“Freedom is never voluntarily
given by the oppressor; it must be
demanded by the oppressed.”
Martin Luther King Jr. (1929-1968).
By Tony Adams
Universal human rights as we know them today have their history in many struggles from the Abolitionists in the 18th and 19th century, to put an end to slavery, the Suffragettes struggles for equality in the 19th and 20th century, the anti –colonial struggles in America in the 18th century and in Asia and Africa in 19th and 20th century to the workers’ on going struggles for better wages, health, and safety standards in the workplace.
Perhaps it is also an echo of this long struggle that one of the most iconic objects at the British Museum, sometimes referred to as the first human rights charter, the Cyrus Cylinder, valued by people all around the world as a symbol of tolerance and respect for different peoples and faiths, toured five major museum venues in the US in 2013 for the very first time. Surely if objects are uniquely able to speak across time and space then this object must be shared amongst a people whose famous historian not so long ago was advocating “a clash of civilizations”. More importantly the fact that a copy of the cylinder is on constant display in the United Nations building in New York is undoubtedly a vivid reminder of the on- going human rights struggle.

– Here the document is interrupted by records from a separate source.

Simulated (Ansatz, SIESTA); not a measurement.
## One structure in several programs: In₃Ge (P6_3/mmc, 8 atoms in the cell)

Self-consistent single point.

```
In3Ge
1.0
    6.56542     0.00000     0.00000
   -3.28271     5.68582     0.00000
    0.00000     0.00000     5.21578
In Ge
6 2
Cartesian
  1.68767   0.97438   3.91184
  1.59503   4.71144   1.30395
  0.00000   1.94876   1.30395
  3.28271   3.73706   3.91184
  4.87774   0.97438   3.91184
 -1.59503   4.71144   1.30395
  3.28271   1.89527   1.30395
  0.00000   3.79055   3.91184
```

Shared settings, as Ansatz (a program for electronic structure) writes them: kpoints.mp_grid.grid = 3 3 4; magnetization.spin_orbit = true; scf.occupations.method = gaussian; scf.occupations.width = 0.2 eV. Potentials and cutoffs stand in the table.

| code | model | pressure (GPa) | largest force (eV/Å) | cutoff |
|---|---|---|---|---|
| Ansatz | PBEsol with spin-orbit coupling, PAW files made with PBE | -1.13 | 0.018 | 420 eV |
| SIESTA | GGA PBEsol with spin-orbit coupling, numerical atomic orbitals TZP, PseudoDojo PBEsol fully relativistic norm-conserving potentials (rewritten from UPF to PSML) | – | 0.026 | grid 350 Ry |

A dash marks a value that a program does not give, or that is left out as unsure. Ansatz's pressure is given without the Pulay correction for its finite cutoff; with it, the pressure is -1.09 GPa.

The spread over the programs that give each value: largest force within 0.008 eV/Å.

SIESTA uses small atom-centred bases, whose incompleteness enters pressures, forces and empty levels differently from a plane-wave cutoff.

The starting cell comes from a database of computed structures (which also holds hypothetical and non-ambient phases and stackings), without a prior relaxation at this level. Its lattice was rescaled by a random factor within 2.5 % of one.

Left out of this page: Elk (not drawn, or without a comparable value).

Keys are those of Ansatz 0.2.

When I think about human rights, I remember this old saying “If the government fears the people, there is liberty, but if the people fear the government, then there is tyranny”. Democracy as I understand it means sovereignty must be vested in the hands of the people. But it has suffered a steady decline in recent years. The independent watchdog Freedom House in its 2011 annual report describes it as a continuing “freedom recession”. Our democracies are trapped by systems that are too big to fail, or more accurately too big to control. Global neoliberalism has led to the deindustrialization of society in the whole of Europe. In the1990’s the steel, car and mining industries were decimated. Large scale privatization saw the entry of private capital into the hallowed domains of social provisions and welfare. A consumerist culture characterized by large scale borrowing which encouraged the growth of debt was endorsed. “Borrow, borrow for that is your future be happy don’t worry” Politicians from both right and center left encouraged the bankers. The denationalization of state interests by private capital was herald as the dictatorship of capital. In effect capitalism and democracy became incompatible.
Under neoliberalism the workers movement was weakened, and the left made irrelevant. It also created and encouraged an institutionalized de-politicization of the masses. In its current phase there is widespread privatization and deregulation and decreasing democratic accountability. The state is redundant, and capitalism and democracy are new strange bedfellows. It preaches austerity arrests its people, punishes its own people, preaches civil liberties but locks up people. It is also in favor of occupying other countries. Meanwhile the right proposes a social and economic vision which is attractive to the masses. As the center of the world markets has shifted eastwards in the 21st century new movements and organizations which have something to offer to prevent the far right are necessary at this juncture. And it is significant to note that the far right always rises when certain sections of the state deem it right to support them for their own use.
When riots police must protect our parliaments then there is something wrong with our democracies. Similarly, there are millions of people in Africa, Asia, Central Asia, the Middle East and South America who still labor on the yoke of tyranny and who yearn to be free. In far too many of these countries despots and dictators have prevailed for decades because the conventional ways of fighting dictators are not working. Simply chanting “PUTIN Must GO” or railing daily about abuses of human rights, acts of brutality and violence alone cannot bring about change. Dictatorships are closed societies and reforms therefore must come from the intellectual, political, constitutional, institutional, and economic spheres of that society. For example, economic liberalization will engender economic prosperity but without political reform that prosperity will not be evenly distributed. It will lead to crony capitalism living the mass of the people in poverty.

Also, we know that dictators have been responsible for many of Africa’s and Asia’s humanitarian catastrophes. Providing relief aid to the victims of repressive rule and leaving the dictators in place makes little sense. It is a Band Aid solution. Indeed, for civil society to be an agent of change their must be a space for expression and dialogue. Real change begins with freedom of expression. A free media is the most effective weapon against all dictatorship. A free media in Somalia, Rwanda, Liberia, Sierra Leone, Libya, Syria and Afghanistan would have saved those countries from implosion. Freedom is an instinctive human feeling and there is a difference between mobilization and organization. Power comes only from the organized masses. You know the truth from constant struggle against lies.